Every person was anticipating a second positive brand engagement, actually looking forward to something brought to them by AT&T, and every one of them (the majority probably 12- to 44-year-olds) left disappointed. A quick reading of the viewer comments under the spot offered proof of that.
That’s self-inflected brand damage that wouldn’t have happened had they made proper use of all their assets, and simply listened to consumers.
They spent big money for creative, then killed the ROI because: a) they didn’t know how/where to use it, and b) they neglected to listen to what consumers were literally telling them right there in the comments section.
One of the benefits of digital is having instant access to where consumers stand with your brand, however, that benefit is completely lost if you don’t act on information presented. You still have to care. If you don’t care enough to act as instantly as consumers react to your marketing, the real-time benefits of digital are wasted. Your digital efforts are simply a one-way bulletin board for TV spots, print ads and other ‘content’ someone thinks consumers want. It’s a lot easier to just listen to them. They’ll tell you.
After reading the comments, I reached out to our New York office to see if the account people could get me the raw footage, so we could give people what they were looking for. Since it was produced by another agency, getting it would have caused someone to jump through hoops, hence no one ever got back to me.
The below video was posted by a third party who wanted it bad enough that he went directly to the production company and asked for the footage, something I as a professional at another agency, couldn’t do due to contractual bindings.

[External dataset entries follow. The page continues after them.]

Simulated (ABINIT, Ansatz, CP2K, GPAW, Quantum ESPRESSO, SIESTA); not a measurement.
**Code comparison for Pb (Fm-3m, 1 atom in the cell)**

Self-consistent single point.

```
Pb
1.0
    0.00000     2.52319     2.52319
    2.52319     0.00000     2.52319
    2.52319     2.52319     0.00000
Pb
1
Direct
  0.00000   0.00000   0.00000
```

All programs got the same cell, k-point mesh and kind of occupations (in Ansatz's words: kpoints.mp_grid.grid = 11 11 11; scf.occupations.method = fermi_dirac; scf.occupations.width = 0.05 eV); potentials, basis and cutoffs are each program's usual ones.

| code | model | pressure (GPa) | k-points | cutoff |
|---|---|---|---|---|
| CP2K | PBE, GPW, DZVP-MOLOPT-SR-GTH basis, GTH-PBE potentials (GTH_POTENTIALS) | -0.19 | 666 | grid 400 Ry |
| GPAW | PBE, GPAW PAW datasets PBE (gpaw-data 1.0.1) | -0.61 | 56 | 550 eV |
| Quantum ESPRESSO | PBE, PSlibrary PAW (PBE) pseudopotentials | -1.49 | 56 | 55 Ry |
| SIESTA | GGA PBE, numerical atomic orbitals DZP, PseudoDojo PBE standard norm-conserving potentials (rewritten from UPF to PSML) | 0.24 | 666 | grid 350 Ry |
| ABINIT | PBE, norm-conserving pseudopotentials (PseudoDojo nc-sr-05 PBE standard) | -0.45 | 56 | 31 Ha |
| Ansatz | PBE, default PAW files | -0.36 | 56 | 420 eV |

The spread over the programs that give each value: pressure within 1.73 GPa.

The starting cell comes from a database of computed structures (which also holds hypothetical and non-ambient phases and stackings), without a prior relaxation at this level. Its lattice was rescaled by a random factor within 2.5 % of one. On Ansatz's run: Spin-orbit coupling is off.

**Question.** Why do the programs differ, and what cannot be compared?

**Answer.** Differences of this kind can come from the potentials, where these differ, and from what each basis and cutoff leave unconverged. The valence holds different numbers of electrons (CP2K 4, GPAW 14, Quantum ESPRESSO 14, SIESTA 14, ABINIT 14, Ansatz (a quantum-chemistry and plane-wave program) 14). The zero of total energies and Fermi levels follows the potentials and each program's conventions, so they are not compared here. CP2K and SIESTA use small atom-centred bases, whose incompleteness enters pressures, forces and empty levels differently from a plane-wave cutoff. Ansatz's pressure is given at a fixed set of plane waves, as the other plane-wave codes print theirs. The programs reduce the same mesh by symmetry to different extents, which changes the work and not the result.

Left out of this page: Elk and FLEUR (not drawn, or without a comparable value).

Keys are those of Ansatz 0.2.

I worked for their digital agency. I couldn’t get it. Here it is:
At the time of writing, this :57 of video has over 60,000 views. AT&T TV :30 spot? A mere couple thousand. You can now only find both online at third party sites. Opportunity squandered.
Large companies need to learn how to operate in the digital age. They need to be as agile as the medium, to make it easier for people to engage with them, to strip away the levels of approval process and ego that so often get in the way, because by the time they get out of their own way, it’s too late; the iron is has gone too cold to strike.
If not, they’ll find themselves left in the dust of the digital age.